The selling stockholders table and related footnotes in the section entitled Selling
Stockholders in the Prospectus is hereby amended and supplemented by the following information:
SELLING STOCKHOLDERS
The following table presents information regarding the beneficial ownership of the selling stockholders that are offering shares of our common stock
pursuant to this prospectus supplement and the Prospectus.
The selling stockholders identified below may currently hold or acquire at any time common
stock in addition to the shares registered hereby. Deerfield Private Design Fund III, L.P., Deerfield Private Design Fund IV, L.P., Deerfield Partners, L.P. (collectively, the Deerfield Lenders) and Deerfield International Master Fund,
L.P. acquired Warrants to purchase up to an aggregate of 6,470,000 shares of our common stock which are offered under the Prospectus pursuant to a Facility Agreement with us dated April 3, 2017. On January 1, 2018, Deerfield International
Master Fund, L.P transferred Warrants to purchase 1,203,420 shares of our common stock to Deerfield Partners, L.P. in a private transaction. The Warrants originally issued pursuant to the Facility Agreement on April 3, 2017 are referred to
herein as the 2017 Warrants.
On August 9, 2018, we and each of the Deerfield Lenders entered into an Amended and Restated Credit
Facility (the Amended Facility Agreement), pursuant to which the Company issued Amended and Restated First Out Waterfall Notes to each of the Deerfield Lenders. The First Out Waterfall Notes issued to the Deerfield Lenders are
convertible into an aggregate of 14,300,000 shares of our common stock, upon the terms, and subject to the conditions, set forth therein, and were allocated equally among the Deerfield Lenders. In addition, we may issue up to a maximum of 2,526,800
shares (Interest Payment Shares) of our common stock to the Deerfield Lenders pursuant to the Amended Facility Agreement in lieu of paying cash to satisfy a portion of its obligation to pay interest owed to Deerfield with respect to the
first-out
waterfall loans.
In connection with the execution of the Amended Facility Agreement, we issued to the
Deerfield Lenders Warrants (the 2018 Warrants) to purchase an aggregate of 8,750,001 shares of our common stock at an exercise price equal to $4.71 per share. The 2018 Warrants were allocated equally among the Deerfield Lenders.
The number of shares of our common stock into which the 2017 Warrants, 2018 Warrants and Amended and Restated First Out Waterfall Notes are exercisable or
convertible and the exercise price of 2017 Warrants and 2018 Warrants are subject to adjustment to reflect any stock splits, recapitalizations or similar adjustments in the number of outstanding shares of our common stock. Under the terms of the
2017 Warrants, 2018 Warrants and Amended and Restated First Out Waterfall Notes, the number of shares of our common stock that may be acquired by a selling stockholder upon any exercise or conversion thereof is generally limited to the extent
necessary to ensure that, following such exercise or conversion, such selling stockholder would not, together with its affiliates and any other persons or entities whose beneficial ownership of our common stock would be aggregated with such selling
stockholder for purposes of Section 13(d) of the Exchange Act, beneficially own in excess of 4.985% of the total number of shares of our common stock then issued and outstanding, which we refer to as the 4.985% blocker. For purposes of the
4.985% blocker, beneficial ownership is determined in accordance with Section 13(d) of the Exchange Act and the rules and regulations promulgated thereunder.

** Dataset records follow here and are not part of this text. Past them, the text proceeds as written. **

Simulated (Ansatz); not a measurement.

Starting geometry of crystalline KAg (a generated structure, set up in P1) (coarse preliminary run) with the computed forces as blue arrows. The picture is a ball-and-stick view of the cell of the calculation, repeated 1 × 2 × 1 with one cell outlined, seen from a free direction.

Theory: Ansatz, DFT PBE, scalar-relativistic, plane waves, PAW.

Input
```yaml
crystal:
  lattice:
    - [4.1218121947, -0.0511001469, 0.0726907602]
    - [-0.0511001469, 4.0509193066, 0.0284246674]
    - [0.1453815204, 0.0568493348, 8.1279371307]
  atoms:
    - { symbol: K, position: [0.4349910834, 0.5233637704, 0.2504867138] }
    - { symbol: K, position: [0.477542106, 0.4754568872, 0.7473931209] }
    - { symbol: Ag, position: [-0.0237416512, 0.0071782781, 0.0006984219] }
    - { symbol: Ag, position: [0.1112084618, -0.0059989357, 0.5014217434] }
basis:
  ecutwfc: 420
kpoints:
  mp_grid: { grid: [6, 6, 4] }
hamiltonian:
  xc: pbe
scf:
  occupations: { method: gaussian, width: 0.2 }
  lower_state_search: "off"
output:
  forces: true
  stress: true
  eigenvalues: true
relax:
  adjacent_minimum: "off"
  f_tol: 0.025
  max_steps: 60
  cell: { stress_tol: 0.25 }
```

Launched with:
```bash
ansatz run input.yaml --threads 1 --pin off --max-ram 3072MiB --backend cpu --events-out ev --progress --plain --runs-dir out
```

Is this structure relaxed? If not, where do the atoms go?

For additional information regarding the Amended Facility Agreement, the Amended and Restated First Out Waterfall Notes, the 2018 Warrants and related
transactions, see our Current Report on Form
8-K,
filed with the Securities and Exchange Commission on August 10, 2018.
Pursuant to the Facility Agreement, we agreed to file the registration statement of which the Prospectus is a part to cover the resale of the shares of our
common stock issuable upon exercise of the 2017 Warrants, and to keep such registration statement effective until the date on which all of the 6,470,000 shares registered for resale under this registration statement have been sold or can be sold
publicly without restriction or limitation under Rule 144 under the Securities Act (assuming all of the Warrants are exercised for cash). Neither the Prospectus nor this prospectus supplement covers the resale of shares issuable upon exercise or
conversion of the 2018 Warrants or the Amended and Restated First Out Waterfall Notes. We have agreed to register the resale of the 2018 Warrants pursuant to a separate registration statement.
Information concerning the selling stockholders may change from time to time, including by addition of additional selling stockholders, and, if necessary, we
will amend or supplement this prospectus accordingly. We cannot predict when or whether any of the selling stockholders will exercise their 2017 Warrants and even if they do, we do not know how long the selling stockholders will hold the shares
acquired upon exercise (or any other shares of our common stock that they may acquire) before selling them, and we currently have no agreements, arrangements or understandings with the selling stockholders regarding the sale or other disposition of
any of the shares. The shares covered hereby may be offered from time to time by the selling stockholders.